These Japanese antique 19th Century Imari Porcelain plates date to the mid-1800's at the age of about 150 years old were a purchase from a Japanese dealer and date to the beginning of the Meiji period of 1868-1912. Please note we found we have three of these, so are changing the post to a per plate price and will update the pictures. They are handmade of lovely old white porcelain in the Rokkaku-zara or six sided, and in this case, a lovely rounded hexagon shape. They are skillfully hand drawn and hand painted artwork of Mt. Fuji in the background and six cranes- three on the ground and three in the air. The cranes themselves have an unusual style of artwork, they remind me of some I have seen on Kakiemon pieces, so then I am wondering if these could actually be old unmarked Kakiemon. They are surrounded by sailboats and landscape of a lake in both underglaze and overglaze enamels, which are very bright still. Nice and a very unique combination of painted colors on white porcelain in green, brown, wine- red, yellow and gold enamels. A border surrounds the unique and rare shape of a medium sized plate. They are in very good condition, no cracks or chips. There is some age wear to the surface of 'flea bites' and minor surface wear to the paint but still holding its vibrancy of color. Stands not included but can help you find some!
SIZE: Width 6.3"or 16 cm, Length 5.5"or 13.97 cm, Height 1.4"or 3.55 cm. Weight 200 grams or 0.44 of a pound each
Imari porcelain 伊万里焼 is the name for Japanese porcelain wares made in the town of Arita, in the former Hizen Province, northwestern Kyūshū. They were exported to Europe extensively from the port of Imari, Saga, between the second half of the 17th century and the first half of the 18th century. The Japanese as well as Europeans called them Imari. In Japanese, these porcelains are also known as Arita-yaki 有田焼. Imari was the trans-shipment port for Arita wares. There are many styles including Nabeshima and Kakiemon. It was the kilns at Arita which formed the heart of the Japanese porcelain industry.

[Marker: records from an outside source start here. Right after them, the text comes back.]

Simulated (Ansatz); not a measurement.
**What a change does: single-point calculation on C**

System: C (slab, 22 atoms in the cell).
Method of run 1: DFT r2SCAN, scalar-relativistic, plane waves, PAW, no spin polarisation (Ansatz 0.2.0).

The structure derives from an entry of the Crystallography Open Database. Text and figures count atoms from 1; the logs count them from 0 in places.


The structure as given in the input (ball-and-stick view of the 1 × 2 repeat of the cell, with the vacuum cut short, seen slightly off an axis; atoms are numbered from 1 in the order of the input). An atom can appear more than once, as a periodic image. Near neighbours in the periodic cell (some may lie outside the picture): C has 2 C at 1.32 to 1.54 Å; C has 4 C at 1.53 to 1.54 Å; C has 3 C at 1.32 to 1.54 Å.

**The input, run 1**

Though sophisticated wares in authentic Japanese styles were being made at Arita for the fastidious home market, European–style designations of Arita porcelain were formed after blue and white kraak porcelains, imitating Chinese underglaze blue-and-white wares, or made use of enamel colors over underglazes of cobalt blue and iron red. The ware often used copious gilding, sometimes with spare isolated sprigged vignettes, but often densely patterned in compartments.
Imari or Arita porcelain has been continually produced up through the present day.